In the depicted embodiment, the nonvolatile storage device 210 includes a hash generation apparatus 230. The hash generation apparatus 230 may perform the hash generation functions described above. In other embodiments, the hash generation apparatus 230 is located in the storage 120. In other embodiments, the hash generation apparatus 230 is distributed across multiple devices.
In the depicted embodiment, the nonvolatile storage device 210 includes a cache module 804. The cache module 804 implements the caching algorithms for the nonvolatile storage device 210 and determines when a particular data unit should be moved out of the nonvolatile storage device 210 and onto the storage 120. In one embodiment, the cache module 804 also participates in managing deduplication processing by the deduplication agent 110.
In one embodiment, the cache module 804 initiates a deduplication process for a data unit when that data unit is about to be moved out of the nonvolatile storage device 210 and onto the storage 120. In certain embodiments, the cache module 804 requests that the deduplication agent 110 determine whether or not the data unit is a duplicate before the data unit is moved onto the storage 120. The cache module 804 may request that the deduplication agent 110 manage the process and simply acknowledge when the deduplication process is complete. In other embodiments, the cache module 804 acts as the requesting entity and generates a hash request which is sent to the input module 312.
In one embodiment, the cache module 804 provides the deduplication agent 110 with information on data units that are being regularly accessed in the nonvolatile storage device 210. A data unit may be accessed, for example, by a read request, a write request, or a modify request. The cache module 804 may identify certain data units as hot data units that are being regularly updated, and those data units that are not being frequently updated as cool data units. In certain embodiments, the cache module 804 may have a predefined access number (for example, accesses per hour) and all data units that have a calculated access number above the predefined access number are designated as hot data units.

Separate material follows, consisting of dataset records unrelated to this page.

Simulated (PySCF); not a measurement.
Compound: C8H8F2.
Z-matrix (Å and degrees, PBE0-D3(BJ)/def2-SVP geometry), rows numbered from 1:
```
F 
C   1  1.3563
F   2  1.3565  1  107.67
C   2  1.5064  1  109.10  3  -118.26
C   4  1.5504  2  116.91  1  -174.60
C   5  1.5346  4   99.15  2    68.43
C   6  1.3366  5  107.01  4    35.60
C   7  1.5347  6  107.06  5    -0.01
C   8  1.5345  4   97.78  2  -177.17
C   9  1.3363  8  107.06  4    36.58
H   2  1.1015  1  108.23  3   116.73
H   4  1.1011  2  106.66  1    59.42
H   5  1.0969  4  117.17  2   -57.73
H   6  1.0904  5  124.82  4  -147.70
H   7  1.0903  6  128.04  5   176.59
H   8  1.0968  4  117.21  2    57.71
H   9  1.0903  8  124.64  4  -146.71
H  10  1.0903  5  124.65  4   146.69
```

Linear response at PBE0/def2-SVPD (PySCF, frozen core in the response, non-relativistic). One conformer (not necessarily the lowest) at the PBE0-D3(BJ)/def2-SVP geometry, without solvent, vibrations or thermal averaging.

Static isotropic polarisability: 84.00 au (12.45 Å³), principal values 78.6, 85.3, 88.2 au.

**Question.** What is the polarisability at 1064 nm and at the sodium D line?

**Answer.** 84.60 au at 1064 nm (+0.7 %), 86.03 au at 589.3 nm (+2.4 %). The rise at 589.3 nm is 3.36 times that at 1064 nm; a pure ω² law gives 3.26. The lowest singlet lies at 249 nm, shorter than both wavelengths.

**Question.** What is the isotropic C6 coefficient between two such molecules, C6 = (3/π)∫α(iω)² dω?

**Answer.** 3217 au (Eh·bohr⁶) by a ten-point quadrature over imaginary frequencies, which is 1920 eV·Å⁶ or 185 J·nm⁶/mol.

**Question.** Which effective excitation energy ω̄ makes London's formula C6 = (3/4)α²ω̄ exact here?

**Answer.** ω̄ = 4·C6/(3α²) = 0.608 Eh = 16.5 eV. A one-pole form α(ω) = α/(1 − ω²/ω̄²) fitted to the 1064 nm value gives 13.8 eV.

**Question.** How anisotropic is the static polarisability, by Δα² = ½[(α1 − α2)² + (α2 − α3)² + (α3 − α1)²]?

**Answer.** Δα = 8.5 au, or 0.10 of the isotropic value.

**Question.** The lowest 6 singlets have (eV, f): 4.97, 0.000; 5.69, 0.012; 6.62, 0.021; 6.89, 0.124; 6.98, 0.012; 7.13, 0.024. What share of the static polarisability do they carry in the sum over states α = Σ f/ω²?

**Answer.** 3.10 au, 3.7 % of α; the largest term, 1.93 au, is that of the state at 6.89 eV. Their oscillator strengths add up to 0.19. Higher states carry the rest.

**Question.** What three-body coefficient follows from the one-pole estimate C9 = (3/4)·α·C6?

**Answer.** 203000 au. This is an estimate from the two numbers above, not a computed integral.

The deduplication agent 110 may be configured to delay any deduplication operations on any data units identified by the cache module 804 as non-ideal candidates for data deduplication. In one embodiment, the cache module 804 identifies hot data units as non-ideal candidates for data deduplication. In certain embodiments, the deduplication agent 110 may delay or deny any deduplication operations on a data unit if it is a non-ideal candidate for deduplication. In one embodiment, the cache module 804 instructs the deduplication agent 110 to add and/or remove certain data units from the list of non-ideal candidates. In another embodiment, the cache module 804 sends an updated list of non-ideal candidates at regular intervals, and the updated list replaces the old list.
In one embodiment, the deduplication agent 110, along with the other modules discussed above, do not perform deduplication operations on those data units which are identified by the cache module 804 as non-ideal candidates. For example, the cache module 804 may prevent hash generation and deduplication of data units that are being frequently updated. Since these data units are likely to change again shortly, performing deduplication on hot data units may be inefficient.
In certain embodiments, the cache module 804 communicates information concerning which data units are non-ideal candidates for deduplication with the groomer module 820. In certain embodiments, the groomer module 820 may not request hash generation for those data units that are identified as non-ideal candidates even when those data units are subject to data grooming operations.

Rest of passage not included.